Operating Systems 2017F Lecture 15
Video
The video from the lecture given on Nov. 7, 2017 is now available. Unfortunately, the video cut out halfway through; audio is also available however.
Notes
In Class
Lecture 15
----------
What's a filesystem?
 - persistent data structure organized around fixed allocation units (blocks)
 - maps hierarchical names (keys) to values
 - provide a file-like API (open, read, write, close, etc)
What does it mean to "make" a filesystem?
 - initialize the data structure
 - "formatting" a disk
Physical versus logical size of a file
 - logical: the "size" your program sees when accessing the file
 - physical: how much space the file takes up on disk
Physical is in terms of blocks - fixed units of storage allocation
 - ext4 has 4k blocks
 - default for many command line utilities is 1k blocks
Kernel programming
 - you may destroy the system you are working on AT ANY TIME
 - HAVE GOOD BACKUPS
 - rsync is your friend
Kernel modules
 - way of splitting up kernel functionality so everything doesn't have to load
   at boot
    - code loaded as part of the initial boot image is hard to get rid of at
      runtime
 - why do we need modules? why not processes?
   - no new mechanisms
   - increased security (restricted access)
   - "microkernel" approach
   - instead of code talking in supervisor mode, processes do IPC
      - filesystems
      - drivers
      - networking
   - minix, QNX, GNU hurd
 - Linux is a "monolithic" kernel.  Why?
   - performance: context switches are expensive
     - techniques to make microkernels fast can be adopted by
       monolithic kernels to make them even faster
   - security benefit is illusory
     - if you control the filesystem process, you already own everything
Additional
--> Core kernel functionality is implemented via modules --> use ls mod to see modules that are loaded
What is a monolithic kernel? --> a type of OS architecture where the entire OS is working in kernel space --> can dynamically load/unload modules at runtime
make localmodconfig: --> takes output of ls mod and configures your kernel
ones.c program:
/dev/ones: --> permissions are read only
file_operations ones_fops(): --> defines what happens when you open a file, read from it, release tells you what happens when you're done with it (not the same thing as close)

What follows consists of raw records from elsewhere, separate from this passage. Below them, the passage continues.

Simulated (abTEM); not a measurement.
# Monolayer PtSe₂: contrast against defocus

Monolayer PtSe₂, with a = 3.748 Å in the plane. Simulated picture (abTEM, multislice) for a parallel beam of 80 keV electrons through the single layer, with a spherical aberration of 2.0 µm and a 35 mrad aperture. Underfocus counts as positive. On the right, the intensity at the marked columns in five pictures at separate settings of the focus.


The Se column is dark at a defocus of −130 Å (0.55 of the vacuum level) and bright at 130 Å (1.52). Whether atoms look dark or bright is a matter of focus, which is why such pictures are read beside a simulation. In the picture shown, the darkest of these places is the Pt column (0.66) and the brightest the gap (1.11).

ones_read(): --> len is the number of bytes to read --> offset tells you where you are in the file --> put_user() takes care of whatever needs to be done to write into that process properly
ones_release:
Why are we using printk instead of printf? --> printf is not yet defined (ie. C library is not available in the kernel) --> kernel doesn't depend on any libraries, all code belongs to the kernel itself --> printk is the kernel's own implementation of printf (outputs to the kernel log --> /var/log/kern.log)
vfs = virtual filesystem layer
How do we limit access to user space processes? --> Do a permission check
--> kernels need to be updated regularly to correct bugs that make the kernel vulnerable to programs trying to gain access to important user space processes --> unlikely() = tells you that this branch is not likely to be taken, optimize the current path
vfs_read:
file->f_op->read: --> this is how our read function will be called
From the Text Book (Filesystem Implementation)
VSFS - Illustrates the a typical Unix file system using vsfs (Very Simple File System). - Introduces some of the basic on-disk structures, access methods, and various policies
	
The mental model of File Systems
- Want to answer these questions:
- What on-disk structures store the file system's data and metadata?
- What happens when a process opens a file?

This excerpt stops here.